But at BoT, the smiles were closer to winces. "People here are very, very confused," said one employee. "Mitsubishi is a great bank but it's much more domestic than BoT, more Japanese in its ways. We're small compared to them, and there's no question about it: BoT will disappear."

Only a Japanese could describe BoT as small - measured by assets it is the 18th largest in the world. But the remark raises interesting questions about the nature of the new bank.

As one of the country's leading commercial banks, Mitsubishi sits at the heart of the gargantuan Mitsubishi keiretsu, a vast industrial grouping encompassing trading houses, insurance companies, heavy industry and electrical manufacturers. BoT specialises in international financing, managing much of the foreign currency holdings of Japan's Ministry of Finance, and handling the government's foreign aid contributions. But the very differences that make the merger such a neat fit have also produced two quite distinct corporate cultures.

In some ways the partners appear to have much in common. Both were founded in 1880 during Japan's Meiji period, when a militarised industrial power was built on the remains of a feudal rice economy in the space of 40 years. Both had grand and powerful connections - Mitsubishi with its own keiretsu, BoT with the imperial family, who were its part-owners. While Mitsubishi consolidated power at home, BoT served as an instrument of Japan's international expansion, underwriting the country's first foreign bond issue in 1911.

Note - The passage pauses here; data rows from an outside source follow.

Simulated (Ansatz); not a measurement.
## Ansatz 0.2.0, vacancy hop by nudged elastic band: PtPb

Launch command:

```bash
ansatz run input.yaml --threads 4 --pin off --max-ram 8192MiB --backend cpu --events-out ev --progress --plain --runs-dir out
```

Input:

BoT is a fast-moving and outward-looking international outfit, but Mitsubishi is a proud Japanese institution: solid, conservative, even a little staid. "During the 1980s Mitsubishi was very cautious," says Mark Faulkner, financial sector analyst at S G Warburg in Tokyo. "To its credit, it didn't get burned. Now it is calling that wisdom, but at the time it looked a lot like slowness, failure to get into aggressive business. BoT employees tend to be more experienced overseas in places where business doesn't just fall their way."

Mitsubishi is the bank your mother would want you to join; BoT is the one to impress the girls.

A willingness to tolerate cultural differences will probably prevent open warfare in the new Tokyo Mitsubishi Bank: head-on clashes and corporate blood-letting have never been the Japanese style. "BoT people aren't going to fight this," says an employee. "But it's a melancholy time; almost like losing your family."